You know the old saying, “There are two sides to every story.” Donald Trump repeated that last Tuesday. Regrettably, such clichéd adages lend themselves to ignoring horrible injustices.
Last weekend, white supremacists gathered in Charlottesville, Virginia to protest the city’s proposed removal of a statue of Confederate general Robert E. Lee. Some carried Nazi flags and wore Ku Klux Klan regalia. Counter-protestors rallied. Tempers grew hot. Violence ensued. One man drove a car into a crowd of counter-protestors and killed a 32-year-old woman.
Trump bemoaned the “egregious display of hatred, bigotry and violence on many sides—on many sides.” Is it bigotry to oppose the belief that non-white, non-Christians should be classified as second-rate citizens or sub-human? Charlottesville does not represent opposing but legitimate principles.

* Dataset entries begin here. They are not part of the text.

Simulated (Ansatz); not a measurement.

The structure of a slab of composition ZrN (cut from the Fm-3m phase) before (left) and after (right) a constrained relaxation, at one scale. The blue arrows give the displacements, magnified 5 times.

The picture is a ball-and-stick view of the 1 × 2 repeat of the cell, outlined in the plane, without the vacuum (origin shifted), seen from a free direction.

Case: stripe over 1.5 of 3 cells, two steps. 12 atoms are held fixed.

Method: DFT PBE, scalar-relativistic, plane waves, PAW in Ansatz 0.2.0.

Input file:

Not until Monday did Trump condemn white supremacy and hate groups by name—just as his American Manufacturing Council began to unravel in disgust. On Tuesday, he circled back and again defended the pro-statue protestors. “There are good people on both sides,” Trump said.
Two sides to every story? I once served as a juror on two criminal trials—a shooting and a stabbing—and a civil trial—a suit against a supermarket chain. These properly represented two sides to each story because jurors were mandated to decide the outcome based on facts. At no time did a judge suggest that any party deserved to be found guilty or innocent, or liable or not at fault, because of who or what they were.
In the criminal trials, the District Attorney’s office was required to make a case against the defendants’ actions, not their characters. In the civil case, the plaintiff’s attorney had to demonstrate wrongdoing by the company, not present an anti-corporate screed. The criminal trials led to convictions. The civil case was dismissed. The juries, after lengthy deliberation, based their decisions on the evidence. The characters and beliefs of all parties played no role in those decisions.
Donald Trump abhors facts. His statement about bigotry on both sides offered legitimacy to the grievances of neo-Nazis against Jews because Jews are, well, Jews. Likewise, he offered white supremacists of all stripes a measure of understanding. In doing so, he implied there must be a measure of truth behind their hatred of African Americans, East Asians, Latinos, South Asians—and Jews.
One could extend this kind of thinking to Hitler. Yes, he ordered the killing of six million Jews and millions of others. But he must have had his reasons. Should we thus tolerate statues of Hitler? By Trump’s logic later in the week, yes. After all, Hitler was a historical figure.
For centuries, American whites enslaved blacks. Weren’t slave owners simply capitalists promoting, like any good conservative, the South’s agricultural economy? Therefore, shouldn’t we maintain statues of Lee, Stonewall Jackson and Jefferson Davis as icons of a bygone, if misguided, culture? Trump also says yes to that.
Each week, I evaluate topics about which to write. With disturbing frequency, Donald Trump preempts them. I could ignore him. But how in good conscience can anyone overlook the moral chaos continually fomented by the White House? If Mr. Trump truly wishes to drain the swamp in Washington, he can resign and go back to flushing gold-plated toilets in Trump Tower.